Lincicome: Caution, franchise quarterback under repair
Here’s a thought. If you have to teach your franchise quarterback how to play quarterback, maybe he is not your franchise quarterback.
Here’s another thought. If your franchise quarterback is having “growing pains,” maybe he is not your franchise quarterback.
One more thought. If “constructive criticism” is needed for your franchise quarterback, maybe … well, you get the idea.
The schooling slash retooling of Caleb Williams appears to be Job 1 at Halas Hall this summer with moment-to-moment assessments of how well Williams is responding to being molded into something that glory, trophies and money say he already is.
Williams did not just wander in from Podunk, West Virginia, as did at least one Bears quarterback, and not a bad one at that, and a better story, too, but from the glamour and hype of a storied football shop, though it must be pointed out that no USC quarterback has ever won a Super Bowl.
No, Williams came with all the noise and nonsense that promises greatness, portends achievement, and soon, certainly the most anticipated quarterback arrival since … let’s see, since recent savior Justin Fields, now departed and unlamented.
Williams has spent years as a quarterback, from the schoolboy fields in Washington, D.C., to the temporary stop at Oklahoma to the high profile glory of Southern California, he was a quarterback. Turns out, he has been doing it all wrong.
The Bears search for a quarterback can be likened to searching for a dropped quarter on the floor of a movie theater. Whatever you find might not be what you are looking for.
But this time would be different. This was not Mitch Trubisky, maneuvered in front of Patrick Mahomes, not Jay Cutler, traded for and more maligned than appreciated, not Rex Grossman, the trivia answer to “Who is the other Bears Super Bowl quarterback?”
Williams was primed and promised, as real a deal as deals get until that deal gets to Chicago, where, as it turns out, Williams suspiciously found lounging at the bottom of the NFL standings. Putting on a brave face and having no other choice, here he is.
What is needed, according to the new bunch brought in specifically to fix what is needed, is more than mere spackling. Reasons must be found for a league high 68 sacks (poor protection), for poor choices, or none (just a rookie), for being the semi-worst quarterback in the league, 28th just behind Fields (bad coaching).

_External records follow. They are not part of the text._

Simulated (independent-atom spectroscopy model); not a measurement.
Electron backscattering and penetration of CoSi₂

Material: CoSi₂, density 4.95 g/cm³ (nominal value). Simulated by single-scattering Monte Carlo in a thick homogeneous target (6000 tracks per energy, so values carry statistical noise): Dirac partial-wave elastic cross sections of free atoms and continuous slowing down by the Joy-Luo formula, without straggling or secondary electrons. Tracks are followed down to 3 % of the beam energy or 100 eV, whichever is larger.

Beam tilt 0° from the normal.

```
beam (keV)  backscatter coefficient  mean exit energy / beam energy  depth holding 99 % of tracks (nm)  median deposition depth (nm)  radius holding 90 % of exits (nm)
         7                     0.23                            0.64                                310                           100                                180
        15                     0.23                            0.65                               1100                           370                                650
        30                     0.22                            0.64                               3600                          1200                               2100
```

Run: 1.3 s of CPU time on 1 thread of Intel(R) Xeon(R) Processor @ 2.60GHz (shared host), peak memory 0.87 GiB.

Blame something called “Hero Ball,” apparently the inclination to make every play a big play. Williams had always been a hero. Everyone told him so. Even if he was 7-5 his last college season.
Remind doubters that goals are there to be met. The 70% completion goal. The 4,000 yards passing goal. Winning more than five football games goal.
Learning to take a snap from the center, the way Tom Brady used to and Mahomes still does, and Josh Allen and Joe Burrows, the way Sid Luckman used to when the Bears popularized the T-formation is now homework.
This is more than just assorted spackling; this is quarterback under repair. Whatever it was about Williams that made him a unanimous No. 1 choice, a Heisman Trophy winner and a “generational talent,” new coach Ben Johnson is apparently unconvinced.
Johnson himself is as over labeled as Williams, being the next great coach. an “offensive mastermind,” putting the two of them in the same frame. If Williams does not work out, it will not be this coach’s fault. If this coach does not work out, well, Williams has already gotten one coach fired.
More thoughts. If the most notable achievement of a franchise quarterback’s first year is to be the first Bears quarterback to get a coach fired during the season, maybe he isn’t a franchise quarterback.
If a franchise quarterback must learn to be more “decisive,” maybe he is not a franchise quarterback.
If a franchise quarterback has to learn to “call plays more smoothly,” maybe he is not a franchise quarterback. If you have to teach him “footwork,” maybe he is not a franchise quarterback.
If a franchise quarterback has to be evaluated daily as “showing improvement,” maybe he is not a franchise quarterback.